He agreed that resistance must only be ‘in the national interest of the country’ – it would have to be ‘aqlaqi’ – ethical. There would be no more rocket attacks on civilians. In other words, no more rocket attacks from Gaza.”
Meshaal told Masri and his friends that he had seen President Bashar Assad of Syria, his vice president Sharaa and Syrian foreign minister Moallem. “He said he wanted their support – but in the end it was the word of the Palestinian people. We were very happy – we said ‘there is a small breakthrough’.
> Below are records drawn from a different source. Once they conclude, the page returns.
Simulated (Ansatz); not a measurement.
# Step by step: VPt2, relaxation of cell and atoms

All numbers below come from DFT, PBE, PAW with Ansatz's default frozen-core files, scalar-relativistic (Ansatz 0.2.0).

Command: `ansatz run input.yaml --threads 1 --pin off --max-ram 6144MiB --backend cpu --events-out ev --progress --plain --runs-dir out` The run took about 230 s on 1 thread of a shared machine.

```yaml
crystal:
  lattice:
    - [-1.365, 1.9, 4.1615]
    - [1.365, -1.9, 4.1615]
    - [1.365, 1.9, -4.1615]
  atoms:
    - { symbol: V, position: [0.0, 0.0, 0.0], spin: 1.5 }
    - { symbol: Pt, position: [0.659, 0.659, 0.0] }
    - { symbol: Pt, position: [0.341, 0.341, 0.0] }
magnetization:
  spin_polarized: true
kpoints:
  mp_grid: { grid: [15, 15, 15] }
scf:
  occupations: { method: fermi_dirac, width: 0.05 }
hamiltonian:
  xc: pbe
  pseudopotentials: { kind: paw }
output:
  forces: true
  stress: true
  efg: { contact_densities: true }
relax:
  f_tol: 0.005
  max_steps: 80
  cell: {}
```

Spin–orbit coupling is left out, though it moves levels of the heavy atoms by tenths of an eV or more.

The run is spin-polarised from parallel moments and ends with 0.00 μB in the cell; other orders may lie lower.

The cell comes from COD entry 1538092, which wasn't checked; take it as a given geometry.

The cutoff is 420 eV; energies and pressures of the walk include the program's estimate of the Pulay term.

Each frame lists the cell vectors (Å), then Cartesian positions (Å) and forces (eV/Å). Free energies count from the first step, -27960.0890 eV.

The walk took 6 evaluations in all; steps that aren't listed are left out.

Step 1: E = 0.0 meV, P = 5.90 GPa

Meshaal said: ‘We won’t let you down.’ We said we would communicate all this to Fatah and the independents on the West Bank and to the Egyptians. In the West Bank, Fatah called it the ‘Hamas initiative’ -- but we said no, it is from everybody. After two days, Meshaal said he had spoken to Egyptian intelligence and they like what we have offered.”
The talks had been successful. Meshaal was persuaded to send two of his top men to Cairo. Masri’s team hoped that Abbas would do the same. Four men – two from each side – travelled to Egypt on 22 April.
A year earlier, when there was a familiar impasse between the two sides in Egypt, the Moubarak regime tried to place further obstacles between them. Meshaal had fruitlessly met with Omar Sulieman – Mubarak’s intelligence factotum and Israel’s best friend in the Arab world – in Mecca. Sulieman effectively worked for the Israelis. Now all had changed utterly.
On the day Abbas and Meshaal went to Cairo, everyone went except the two rival prime ministers, Fayad and Hanniyeh. Hamas agreed that over the past four years, the Israelis had seized more of Jerusalem and built many more settlements in the occupied West Bank.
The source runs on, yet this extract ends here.